Ion Cluster

From Cse
Jump to: navigation, search

The Ion Cluster

ion.cc.gatech.edu

The Ion cluster consists of 8 compute nodes plus a head node (ion.cc.gatech.edu) and 4 Nvidia S1070 Tesla units. The nodes are interconnected via a DDR InfiniBand fabric. Jobs on Ion are managed by the Torque resource managager.

Tech Specs

Compute Nodes

Each node (i1-i8) has the following hardware configuration:

  • 2 x Intel Xeon X5550 quad-core Nehalem processors @ 2.66GHz (Hyperthreading enabled)
  • 24GB Memory
  • 2 x Nvidia Tesla T10 boards (half of an S1070)
  • 250GB 7200RPM SATA hard drive
  • Mellanox ConnectX DDR InfiniBand HCA

Head Node

  • 2 x Intel Xeon X5550 quad-core Nehalem processors @ 2.66GHz (Hyperthreading enabled)
  • 12GB Memory
  • 2 x 250GB 7200RPM SATA hard drive (RAID 1)
  • Note: The head node contains no GPUs.

Software Available

  • CUDA Toolkit 2.3 (/usr/local/cuda)
  • Nvidia driver version 190.29 with CUDA and OpenCL support
  • Nvidia OpenCL Visual Profiler (/opt/openclprof1.0)
  • PETSc 3.0.0-p9 (/opt/petsc-3.0.0-p9)
  • Matlab 2009a (/opt/matlab2009a)
  • Intel C/C++/Fortran Compiler 11.1 (/opt/intel/Compiler/11.1/059)
  • FFTW 3.2.2 (/opt/fftw-3.2.2)
  • OpenMPI 1.3.3 (/opt/openmpi-1.3.3)
  • MPICH2 1.2.1 (/opt/mpich2-1.2.1)
  • CULA versions 1.3a and 2.0-preview (/opt/cula-<version>/, documentation in the doc/ directory for each version)
  • HPC Toolkit version 5.0.1, built with OpenMPI 1.4.3 (gcc 4.4) installed in /opt/hpctoolkit-5.0.1-r3440-gcc44 (http://hpctoolkit.org/)

Usage

Policies

  1. Please do not run memory- or CPU-intensive tasks on the head node (ion.cc), as this can negatively affect the performance and availability of the cluster for other users.
  2. It is recommended that you compile your code on ion.cc before submitting a job to one or more compute nodes.
  3. When running an interactive session, please log out as soon as your job is finished. If you are running a long job and will need to leave it unattended, please run it as a batch job with an appropriate walltime limit.

Job Submission

The Ion cluster runs the Torque Resource Manager with the Maui Cluster Scheduler. Users submit jobs to the compute nodes through the qsub command. Users cannot log into compute nodes directly without submitting a job.
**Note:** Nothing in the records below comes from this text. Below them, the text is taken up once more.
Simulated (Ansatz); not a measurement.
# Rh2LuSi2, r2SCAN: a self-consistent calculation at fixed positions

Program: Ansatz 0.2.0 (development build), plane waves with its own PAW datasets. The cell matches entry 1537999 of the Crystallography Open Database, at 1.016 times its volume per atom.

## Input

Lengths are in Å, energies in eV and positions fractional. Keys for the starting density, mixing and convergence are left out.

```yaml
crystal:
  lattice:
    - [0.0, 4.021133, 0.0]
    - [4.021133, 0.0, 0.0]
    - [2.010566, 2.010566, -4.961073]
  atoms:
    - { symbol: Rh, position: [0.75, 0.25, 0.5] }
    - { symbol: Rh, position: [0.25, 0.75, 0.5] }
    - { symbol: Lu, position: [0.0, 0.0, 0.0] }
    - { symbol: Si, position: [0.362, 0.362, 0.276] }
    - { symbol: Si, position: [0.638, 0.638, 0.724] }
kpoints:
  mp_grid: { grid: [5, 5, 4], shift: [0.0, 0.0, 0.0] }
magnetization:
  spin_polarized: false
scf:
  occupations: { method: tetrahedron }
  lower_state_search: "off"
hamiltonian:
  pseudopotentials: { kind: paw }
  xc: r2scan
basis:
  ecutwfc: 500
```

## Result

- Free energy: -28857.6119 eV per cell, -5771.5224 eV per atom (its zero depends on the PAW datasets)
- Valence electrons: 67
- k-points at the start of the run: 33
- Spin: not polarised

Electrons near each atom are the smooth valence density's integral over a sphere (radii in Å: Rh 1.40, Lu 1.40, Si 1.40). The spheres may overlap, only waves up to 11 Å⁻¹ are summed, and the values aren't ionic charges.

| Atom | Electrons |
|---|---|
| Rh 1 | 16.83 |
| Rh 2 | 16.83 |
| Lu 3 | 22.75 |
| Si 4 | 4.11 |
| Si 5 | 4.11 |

Torque jobs come in two flavors: interactive and batch. Interactive jobs give you an interactive shell on the first node in your allocation. Batch jobs allow you to submit a shell script (optionally with qsub options given in special comments) to run your code on the compute nodes. Batch jobs are useful for long-running programs.

Batch Jobs

To run the executable ~/myprog on one cluster node, you could create a file called myjob.sh with the following content:

#PBS -l nodes=1
#PBS -l walltime=00:05:00
#PBS -N MyJobName
./myprog arg1 arg2 arg3

The #PBS lines provide instructions on how to run your job to the qsub command. Alternatively, these options could have been provided on the command line. In this case, the job runs on a single node, with a maximum wall time of 5 minutes (The job will be forcibly killed if it hasn't terminated on its own by then). The job's name, up to 15 non-whitespace characters provided with the -N option, will be displayed in the output of the qstat command.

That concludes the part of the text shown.